Fondé en 1983 --Unis pour la diversité et l'égalité raciale

QUEBEC'S CHECK OF INTERNATIONAL STUDENTS' FRENCH PROFICIENCY LIKELY RACIALLY DISCRIMINATORY AND UNCONSTITUTIONAL



Montreal, April 18, 2017 — The recent practices of the Quebec Ministry of Immigration, Diversity and Inclusion (MIDI) to scrutinize and penalize international students about their French proficiency may be racially discriminatory, in violation of these students' constitutional rights, and should be legally challenged.

Recently, many international students, notably from China, India and the Middle-East, have seen their application for the Certification of Selection of Quebec (CSQ), which paves the way for permanent residency in Canada, rejected by MIDI officials.

Since January 2017, several students have received a letter summoning them to an interview at the MIDI office, for the stated purpose of checking whether they meet the requirements of the Quebec Experience Program (PEQ), a fast-track program for international students to obtain a CSQ in view of gaining permanent residency.

In this letter, the department states that “[there are] grounds to believe that you have provided information or a document that is false or misleading regarding your level of knowledge of the French language.”

At this meeting, the students were met by a French language evaluator, who was sometimes accompanied by an immigration official, and were asked to converse in French. The interview usually lasted for 30 minutes. Afterwards, the students received a letter from MIDI stating that their CSQ application has been rejected on the basis that they have shown a level of oral French below level 7 or 8 of the Quebec ranking of the French competency level.

The impacted international students have submitted, as part of their CSQ application, a certificate of French language training issued by local schools or school boards. Most of them have disbursed thousands of dollars in tuition to study French, often during an entire year, in order to receive this official certificate of French language competency, an essential document for the issuance of the CSQ.

For MIDI, the purported failure of the oral French evaluation is an indication that the students have provided false or misleading information or documentation. Consequently, they may be banned from re-applying for the CSQ for a period of five years.

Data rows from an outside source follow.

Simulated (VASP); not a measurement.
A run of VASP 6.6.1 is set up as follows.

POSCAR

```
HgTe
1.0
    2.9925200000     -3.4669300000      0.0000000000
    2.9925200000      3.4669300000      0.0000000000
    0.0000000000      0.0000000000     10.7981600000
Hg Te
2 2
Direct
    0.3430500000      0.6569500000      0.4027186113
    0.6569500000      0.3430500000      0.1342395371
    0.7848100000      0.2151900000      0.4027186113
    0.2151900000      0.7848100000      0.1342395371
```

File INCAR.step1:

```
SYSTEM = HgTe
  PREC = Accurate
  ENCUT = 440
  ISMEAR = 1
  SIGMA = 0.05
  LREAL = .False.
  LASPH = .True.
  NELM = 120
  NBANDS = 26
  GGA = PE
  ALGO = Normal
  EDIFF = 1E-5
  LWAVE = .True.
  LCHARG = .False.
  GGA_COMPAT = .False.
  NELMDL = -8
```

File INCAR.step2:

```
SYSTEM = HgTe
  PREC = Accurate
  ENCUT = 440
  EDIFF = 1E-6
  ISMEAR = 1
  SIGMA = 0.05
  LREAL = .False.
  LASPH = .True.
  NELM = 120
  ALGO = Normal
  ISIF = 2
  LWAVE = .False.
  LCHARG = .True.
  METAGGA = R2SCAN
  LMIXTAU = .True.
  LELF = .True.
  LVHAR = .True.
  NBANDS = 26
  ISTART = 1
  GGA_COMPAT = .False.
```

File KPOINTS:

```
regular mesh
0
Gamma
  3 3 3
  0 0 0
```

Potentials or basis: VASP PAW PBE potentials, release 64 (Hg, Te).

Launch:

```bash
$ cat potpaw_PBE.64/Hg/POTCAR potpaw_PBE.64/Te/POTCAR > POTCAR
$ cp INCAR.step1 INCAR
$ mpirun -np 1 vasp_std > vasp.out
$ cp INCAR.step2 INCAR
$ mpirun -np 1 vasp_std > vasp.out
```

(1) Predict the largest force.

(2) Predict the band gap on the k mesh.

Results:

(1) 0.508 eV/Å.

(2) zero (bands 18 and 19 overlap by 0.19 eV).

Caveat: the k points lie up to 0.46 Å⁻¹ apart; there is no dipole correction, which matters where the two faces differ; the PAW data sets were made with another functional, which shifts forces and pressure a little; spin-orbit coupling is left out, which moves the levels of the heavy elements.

CRARR considers these MIDI practices to be constitutionally suspect since they disproportionately impact racialized students more so than those from France and the United States, the two other major groups of international students.

“MIDI engages in heightened scrutiny and suspicion of mostly racialized international students by singling them out for differential treatment, while failing to inform them why their French language certificate is 'false or misleading', when this document is legally issued by a Quebec school board,” said CRARR Executive Director Fo Niemi.

“Key elements of profiling based on race, language and national origin are present,” he noted.

“The process lacks transparency and fairness, and may involve arbitrary testing methods, as the evaluation is strictly oral, without known evaluation criteria, and conducted by individuals without proper identification and known credentials”, Niemi added.

It is clear that the MIDI process operates under the presumption that the international students have knowingly or deliberately submitted a fraudulent certificate pertaining to French language competency.

“In its letter of summon, the MIDI informs the CSQ applicant, at the outset, of the department's intent to reject their application on the grounds that the submitted certificate is 'false or misleading', without presenting any evidence to this effect, before, during or after the interview, ” said Me Stephen De Four-Wyre, a member of CRARR's legal team.

“This presumption of guilt is a clear violation of the students' constitutional right to the presumption of innocence because it is an arbitrary reversal of the burden of proof onto each student who now has the onus to prove that he or she did not commit fraud”, added De Four-Wyre.

CRARR's legal team is set to help any international student who has been denied the CSQ or banned from reapplying. As a first step, CRARR has formally requested the Quebec Ombudsman to launch an investigation into MIDI's administrative practices.

“MIDI’s treatment of these international students goes right against the Quebec government's laudable objective to entice them to stay in Quebec as productive permanent residents, and future citizens,” Niemi noted.